Lewis Hamilton and George Russell both say they could not see the car in front of them despite being at the head of the train behind the Safety Car in the rain-hit Belgian Grand Prix.
Four laps of the Spa-Francorchamps circuit were completed behind the Safety Car overall, in an attempt to restart the race, but the conditions were deemed too dangerous for racing.
Half points were awarded as Hamilton and Russell finished on the podium, behind Max Verstappen, because of their qualifying performances.
"There was aquaplaning into [Turn] 5," Hamilton told RacingNews365.com and other select members of the press. "I couldn't go flat out down the straight because I had no idea where George was, whether he was braking, to get a gap to the guy, because he can't see the car ahead of him.
"There were moments where I was like, 'I'm slowing down', because I can't see where they are, and who knows where the car is behind me [is].
"Then Eau Rouge was pretty tricky and I guess really the worst thing would be if we had a crash, like we saw on Saturday with Lando [Norris], and you come up that hill, you wouldn't be able to see if there was a driver in the middle of the road.
"There definitely was, unfortunately, no moment that we could race. Maybe in the morning, I think there was less rain in the morning."
Russell, who started on the front row for the first time in his Williams F1 career after an extraordinary Q3 lap, says he "might as well have had his eyes closed" when asked how poor the visibility was.
Similarly to race-winner Verstappen, he also questioned whether the race could have started earlier to avoid the worst of the wet weather.

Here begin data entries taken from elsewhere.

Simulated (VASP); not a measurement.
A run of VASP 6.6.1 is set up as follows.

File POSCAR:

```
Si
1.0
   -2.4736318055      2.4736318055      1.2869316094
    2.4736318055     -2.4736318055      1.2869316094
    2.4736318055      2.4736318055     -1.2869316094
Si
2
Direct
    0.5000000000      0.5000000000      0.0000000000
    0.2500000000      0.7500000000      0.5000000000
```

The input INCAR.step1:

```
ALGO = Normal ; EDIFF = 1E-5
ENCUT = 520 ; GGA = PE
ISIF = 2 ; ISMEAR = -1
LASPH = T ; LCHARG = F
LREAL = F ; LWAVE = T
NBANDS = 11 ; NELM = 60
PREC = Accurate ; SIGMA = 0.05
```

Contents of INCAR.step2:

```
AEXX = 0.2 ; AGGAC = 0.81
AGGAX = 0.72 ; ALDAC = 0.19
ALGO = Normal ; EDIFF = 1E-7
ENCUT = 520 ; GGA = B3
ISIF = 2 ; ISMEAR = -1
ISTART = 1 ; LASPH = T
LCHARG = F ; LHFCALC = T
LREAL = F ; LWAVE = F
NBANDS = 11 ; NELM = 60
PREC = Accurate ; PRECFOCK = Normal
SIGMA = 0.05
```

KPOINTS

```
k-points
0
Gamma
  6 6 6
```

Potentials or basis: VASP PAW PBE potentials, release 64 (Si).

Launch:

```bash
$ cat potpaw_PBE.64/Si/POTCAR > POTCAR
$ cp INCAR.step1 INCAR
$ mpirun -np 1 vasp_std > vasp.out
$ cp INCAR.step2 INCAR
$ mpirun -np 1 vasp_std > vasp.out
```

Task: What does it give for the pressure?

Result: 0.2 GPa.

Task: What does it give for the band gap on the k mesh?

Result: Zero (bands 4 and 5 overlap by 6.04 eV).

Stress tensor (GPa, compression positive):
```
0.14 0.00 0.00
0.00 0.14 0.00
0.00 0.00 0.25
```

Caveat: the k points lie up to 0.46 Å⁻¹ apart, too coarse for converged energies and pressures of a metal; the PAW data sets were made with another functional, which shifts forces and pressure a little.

"Coming out of Turn 1, all the way up through Eau Rouge and into Turn 5, I felt like as soon as we were over probably 200km/h that [the] spray was just too drastic, and I had absolutely no idea where Max was," explained Russell.
"It was probably more concerning for drivers behind me because they can't see me as well and I rarely got full throttle down the straights, and you were just losing tyre temperature as well.
"The laps behind the Safety Car and everything, one after another, was just making it impossible out there. We may as well have been driving up the straight with our eyes closed at points because that's how it would have been had the race started.
"It would have been chaos, so we made the right call to not race from three o'clock onwards. Whether we could have pushed it forward, pre-empting this weather – who knows?"